ISLAMABAD:
Pakistan has fulfilled another condition of the International Monetary Fund (IMF) by linking 12,861 major retailers — including large shopping centres, textile and leather businesses, and restaurants — to the Point of Sale (POS) system.
According to the Federal Board of Revenue (FBR), it is now mandatory for large retailers operating in Pakistan to connect with the FBR’s computerised system.
Officials say that, in line with the agreed conditions with the IMF, the process of documenting various sectors of the economy is ongoing.
As part of this effort, the FBR has accelerated the registration of Tier-1 retailers, including those in textiles, leather businesses, and restaurants.
So far, 12,861 large businesses or Tier-1 retailers have been connected to the POS system. The total number of branches for these retailers stands at 35,761, and there is a plan to register 40,000 Tier-1 retailers over the next two years.
Large retailers with an annual turnover or sales exceeding Rs500 million will be linked to the digital invoicing system by the end of the current fiscal year.
According to the FBR, the purpose of the POS system is to prevent tax evasion and increase revenue. Progress is also being made in real-time sales tax monitoring and electronic invoicing.
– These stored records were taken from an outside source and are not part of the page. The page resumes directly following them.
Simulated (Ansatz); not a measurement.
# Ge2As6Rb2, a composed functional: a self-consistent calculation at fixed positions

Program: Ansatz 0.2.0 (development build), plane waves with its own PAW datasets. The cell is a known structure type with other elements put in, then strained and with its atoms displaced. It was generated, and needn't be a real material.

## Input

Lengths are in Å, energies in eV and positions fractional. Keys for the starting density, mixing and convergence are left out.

Currently, the number of Tier-1 retailers stands at 11,301, with 23,676 branches.
Around 1,000 large restaurants with 1,490 branches have been connected to the POS system. 560 Tier-1 retailers in the textile and leather sectors have also been registered so far.
Through the POS system, computerised sales data will be transmitted directly to the FBR. Violations may result in fines ranging from Rs500,000 to Rs3 million, or even business closure.